Monday, August 9, 2010


So I sat down at the keyboard, deciding that I would figure out major and minor scales, and what triads they contained at each position, and got lost just in the major scale. See, the whole TTsTTTs thing always bothered me -- so asymmetric. Why two tones, then a semitone, followed by three... never made sense. Why not the other way around, or some other pattern. And the whole layout of the piano keyboard contains this pattern. The structure of the major scale is built into the interface. It's mathematically unpleasing, which is one of the reasons why, when extending my interval practice into scales and arpeggios, I often stuck to the totally symmetric ones, built entirely from a single interval: chromatic, whole tone, dim7, augmented.

While diddling, I remembered reading a claim that the scale is in fact symmetric, being built from two identical four-note tetrachords, each consisting of a perfect fourth divided as TTs. That claim confused me at the time, too, since it's clearly not symmetric. Still, it kinda is, since you've got the same note pattern in each half (approximately half, anyway) of the octave, separated by a whole step.

So what happens if you start minor, eg C-D-Eb-F, ie TsT? Does repeating that in the upper half give you one of the minor scales? Well no. You get a Dorian mode, which has a minor feel, from the flatted third, but is not one of the classical ones (natural, harmonic, or melodic). To get melodic minor (going up melodic, TsTTTTs, sometimes called jazz minor if you're planning on playing the same notes going down) you put the major tetrachord on the top, TTs, since those notes are the same as the major scale. Fine, so different scales can get built by combining different tetrachords. That's kind of interesting, since we can therefore use the tetrachords as an organizing concept to relate different scales which have parts which sound the same. To build a natural minor, we use the last tetrachord, sTT, on the top. If you build a scale from two of those, you get the Phyrgian mode, C-Db-Eb-F G-Ab-Bb-C. I guess it's almost obvious that building a scale from two of the same of any these tetrachords (what wikipedia calls diatonic tetrachords, and names the three Lydian, Dorian, and Phrygian) has to give you a mode of the major scale, since the semitones are the same distance apart. But there are only three of them anyway. I suspect pianists learn those shapes, and use those patterns in playing.

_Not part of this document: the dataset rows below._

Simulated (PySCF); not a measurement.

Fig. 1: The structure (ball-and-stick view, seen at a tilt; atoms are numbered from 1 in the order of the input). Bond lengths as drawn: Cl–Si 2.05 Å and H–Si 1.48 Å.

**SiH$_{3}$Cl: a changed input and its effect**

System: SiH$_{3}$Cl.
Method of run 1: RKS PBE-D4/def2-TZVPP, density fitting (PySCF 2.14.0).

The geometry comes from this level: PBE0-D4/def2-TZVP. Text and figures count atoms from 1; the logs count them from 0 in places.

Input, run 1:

The asymmetry of the major scale comes from placing the upper tetrachord a whole step above the lower tetrachord, but not vice versa. So we can distinguish upper and lower. This is not the only choice, and other choices give us other scales. Each tetrachord covers a fourth, so to make a complete octave, we need to add a total of two semitones. We can put them both between lower and upper, giving the major scale, so that the last note of the upper tetrachord, C, is the same as the first note of the lower tetrachord; or both after the upper tetrachord, so that the last note of the lower tetrachord, F, is the first note of the upper tetrachord, giving us the Lydian mode. Conceivably we could divide them equally, with a semitone between lower and upper, and another between upper and lower. This gives the eight note scale, C-D-E-F-F#-G#-A#-B-C, a scale for which I don't know a name. It sounds kinda like a whole tone scale, but with passing tones inserted. Like the whole tone scale, it is symmetrical, or at least, more symmetrical than the major scale. Might be worth looking at what scales are generated by those choices for the other tetrachords.

We could also symmetrize by not demanding we end up with an octave. You lose the idea of the scale as a closed circle, but maybe it could work anyway. Without adding any gaps, just extending the TTs (Lydian) tetrachord, two fourths make a m7, and you start moving through the circle of fifths as you go up the scale, every part sounding kind of in a major key, but mutating as you go: C-D-E-F, F-G-A-Bb, Bb-C-D-Eb, and so on. Or if you put a whole step between both upper and lower, you get something similar, but moving up by fifths instead of by fourths: C-D-E-F, G-A-B-C, D-E-F#-G, A-B-C#-D, ...

You might have noticed I skipped harmonic minor. It's that minor third, which doesn't occur in any permutation of TTs. Wikipedia puts this into a separate class of tetrachords, calling it chromatic, with two semitones and a minor 3rd. Lots more scales can come out of here no doubt, and almost certainly as well from another class of tetrachord that I wouldn't have thought of, because you can't play it on a piano: major 3rd, quartertone, quartertone.

Finally, why a fourth? This, at least, I have a good answer for. It's the smallest perfect interval, and the perfect intervals are unique, not because they have simple integer ratios of frequencies (though they do), and not because we call them a special name (though we do), but rather because it is for perfect intervals alone that we have hardware in our brains to measure. Perfect intervals are innate, all other intervals are learned and cultural. And the fourth is the smallest one.

So I didn't figure out major and minor, but I did manage to clear up a longstanding confusion of mine over the symmetries, and lack thereof, of the basic major scale. Seems like enough for an evening.